Fri, Feb 16, 7PM — Steve Yarbrough, author of THE UNMADE WORLD: A NOVEL, and Ewa Hryniewicz-Yarbrough, author of OBJECTS OF AFFECTION

About OBJECTS OF AFFECTION:

Ewa Hryniewicz-Yarbrough arrived in the United States from Poland in 1984, bringing memories of life under a totalitarian regime, where the personal was always political. In essay after essay in Objects of Affection, her remarkable debut, Hryniewicz-Yarbrough shows the immigrant’s double perspective, exploring a bi-polar world of displacement and rootlessness, geography and memory, individual and family history, always with an acute awareness of losses and gains that accompany adaptation to a new language and culture and the creation of a new identity.
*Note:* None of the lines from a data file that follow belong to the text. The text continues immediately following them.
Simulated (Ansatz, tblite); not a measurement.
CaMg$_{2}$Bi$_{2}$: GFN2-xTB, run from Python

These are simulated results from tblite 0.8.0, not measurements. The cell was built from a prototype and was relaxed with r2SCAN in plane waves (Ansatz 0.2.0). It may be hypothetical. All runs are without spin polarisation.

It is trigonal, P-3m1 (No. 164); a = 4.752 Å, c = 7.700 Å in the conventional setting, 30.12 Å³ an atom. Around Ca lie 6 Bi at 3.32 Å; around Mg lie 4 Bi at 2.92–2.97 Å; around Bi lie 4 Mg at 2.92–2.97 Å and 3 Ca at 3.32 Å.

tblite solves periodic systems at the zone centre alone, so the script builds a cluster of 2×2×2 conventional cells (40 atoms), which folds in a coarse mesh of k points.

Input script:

Ewa Hryniewicz-Yarbrough is a native of Poland. Her essays were published in journals such as Agni, Ploughshares, The American Scholar, The Threepenny Review, and TriQuarterly. One of her pieces, “Objects of Affection,” was selected for inclusion in The Best American Essays 2012; five others were listed among Notable Essays for 2011, 2013, 2014, 2015, and 2017. She divides her time between Boston and Kraków.

About THE UNMADE WORLD:

Set against a backdrop of the current political and cultural upheaval in the US and Eastern Europe, The Unmade World is a thoughtful, scope-y literary novel with a dose of suspense that moves from Poland to California to the Hudson Valley and back to Poland. It covers a decade in the lives of an American journalist and a Polish small businessman turned petty criminal and the wrenching aftermath of an accidental, tragic encounter between these two on a snowy night in 2006 on the outskirts of Krakow. The accident costs the lives of the American journalist Richard Brennan’s wife and daughter, an event that colors the rest of his life. It also leads to a downward spiral for Bogdan Baranowsk, leaving emotional scars as he suffers the seemingly inevitable loss of his business, his home, and his wife. The Unmade World is a story of ordinary, otherwise decent people from various backgrounds and circumstances who must learn how to live with the personal grief, sense of guilt, and the emotional consequences of violence. Along the way, the novel grapples with a spectrum of cultural and political issues. It includes a murder mystery wrapped around the corruption of major college sports, the pressures on immigrants and refugees in both the US and Poland, the fallout of political change, economic upheavals and armed conflicts–including the horrific destruction of Luhansk, Ukraine in 2014. It also references the 2016 presidential campaign, cultural politics in the American university, and the demise of print journalism, etc., though never in a dogmatic or overtly partisan way.

Steve Yarbrough is the author of ten books. He has won numerous awards, including the Richard Wright Award, the Robert Penn Warren Award, the California Book Award, the Mississippi Institute of Arts and Letters Award for Fiction, the Mississippi Authors Award, etc. He has also been a finalist for the PEN/Faulkner Award. His work has appeared in Best American Short Stories, Best American Mystery Stories, and the Pushcart Prize Anthology, and has also been published in Ireland, the UK, the Netherlands, Japan and Poland. He currently teaches at Emerson College and lives in Stoneham, MA with his wife Ewa.